Surf’s Up in Portugal - The American Spectator | USA News and Politics
Surf’s Up in Portugal
by

Nazaré.

Does that mean anything to you? It didn’t mean anything to anybody a dozen years ago. But the little town of that name on the Portuguese coast has in the past few years vaulted into prominence as the go-to destination for surfers the world round.

But not just any surfers — big-wave riders only.

We aren’t talking high school kids ditching eighth-period English and nipping off to ride a couple of late-afternoon breakers down by the pier. We’re talking men and women strapping on wetsuits and inflatable life vests to be towed by a jet ski into 60- and 70-foot monsters that could kill them if they wiped out, or at a minimum drag them under and hold them in the whitewater churn for multiple minutes.

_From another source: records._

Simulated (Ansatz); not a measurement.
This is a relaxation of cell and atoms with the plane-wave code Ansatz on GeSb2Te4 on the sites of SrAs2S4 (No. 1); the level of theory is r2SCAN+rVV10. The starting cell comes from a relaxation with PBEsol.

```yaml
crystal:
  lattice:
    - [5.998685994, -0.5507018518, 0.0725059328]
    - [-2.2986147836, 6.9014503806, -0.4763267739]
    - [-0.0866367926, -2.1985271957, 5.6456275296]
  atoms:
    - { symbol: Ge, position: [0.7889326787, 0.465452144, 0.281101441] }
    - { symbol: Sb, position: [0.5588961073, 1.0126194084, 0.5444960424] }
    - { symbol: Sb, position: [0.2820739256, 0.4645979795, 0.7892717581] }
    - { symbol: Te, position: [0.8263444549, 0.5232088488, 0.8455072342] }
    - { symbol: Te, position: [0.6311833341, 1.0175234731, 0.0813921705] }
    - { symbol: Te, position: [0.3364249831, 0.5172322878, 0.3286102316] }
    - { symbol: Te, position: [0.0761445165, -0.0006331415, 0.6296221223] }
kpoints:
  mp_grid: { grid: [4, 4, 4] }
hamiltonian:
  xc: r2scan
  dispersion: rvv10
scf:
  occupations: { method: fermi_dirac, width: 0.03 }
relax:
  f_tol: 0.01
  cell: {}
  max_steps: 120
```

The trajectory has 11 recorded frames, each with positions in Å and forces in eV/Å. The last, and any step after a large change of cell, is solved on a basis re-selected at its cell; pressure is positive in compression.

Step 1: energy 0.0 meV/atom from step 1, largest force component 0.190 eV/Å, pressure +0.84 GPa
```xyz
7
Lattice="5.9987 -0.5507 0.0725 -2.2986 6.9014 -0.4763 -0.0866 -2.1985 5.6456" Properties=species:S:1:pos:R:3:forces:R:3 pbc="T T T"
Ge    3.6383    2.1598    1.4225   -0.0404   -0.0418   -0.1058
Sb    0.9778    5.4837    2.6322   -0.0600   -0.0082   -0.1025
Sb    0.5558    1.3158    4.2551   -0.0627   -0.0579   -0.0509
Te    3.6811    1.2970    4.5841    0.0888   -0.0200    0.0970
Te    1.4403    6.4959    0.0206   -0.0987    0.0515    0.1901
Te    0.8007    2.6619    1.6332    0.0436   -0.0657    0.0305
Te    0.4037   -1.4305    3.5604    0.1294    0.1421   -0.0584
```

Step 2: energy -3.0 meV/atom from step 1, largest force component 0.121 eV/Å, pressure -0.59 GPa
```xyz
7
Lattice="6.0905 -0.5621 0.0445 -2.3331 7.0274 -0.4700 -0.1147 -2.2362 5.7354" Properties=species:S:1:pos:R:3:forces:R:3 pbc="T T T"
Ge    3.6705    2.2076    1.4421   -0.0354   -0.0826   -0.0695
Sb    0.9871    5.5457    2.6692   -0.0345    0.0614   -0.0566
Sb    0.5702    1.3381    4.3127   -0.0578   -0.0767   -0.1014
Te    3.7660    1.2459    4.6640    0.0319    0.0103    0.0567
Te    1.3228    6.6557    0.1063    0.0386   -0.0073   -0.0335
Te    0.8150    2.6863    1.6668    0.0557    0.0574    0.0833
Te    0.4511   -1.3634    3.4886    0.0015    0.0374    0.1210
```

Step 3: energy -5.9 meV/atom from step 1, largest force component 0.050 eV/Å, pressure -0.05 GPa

That is, like, gnarly, bro!

What is it about this place? And why has it become Europe’s big-wave capital, if not the world’s?

A confession before we get too far into this. I’m no more a surfer than I am an intergalactic traveler. I’ve been on a surfboard in my life, but never on my feet on a surfboard — I’ve only made it to my knees. But I lived on the ocean for years, in Pacific Beach (San Diego), and when the surf was big, compliments of a storm off the Mexican coast, I could watch the waves crash onto the sand for hours. The power, the sound, the regularity — I was transfixed, and that fascination has stayed with me.

But big in San Diego is not big at Peahi (aka Jaws) on the North Shore, or at Mavericks, or at Todos Santos, or at any other renowned big-wave surf spot.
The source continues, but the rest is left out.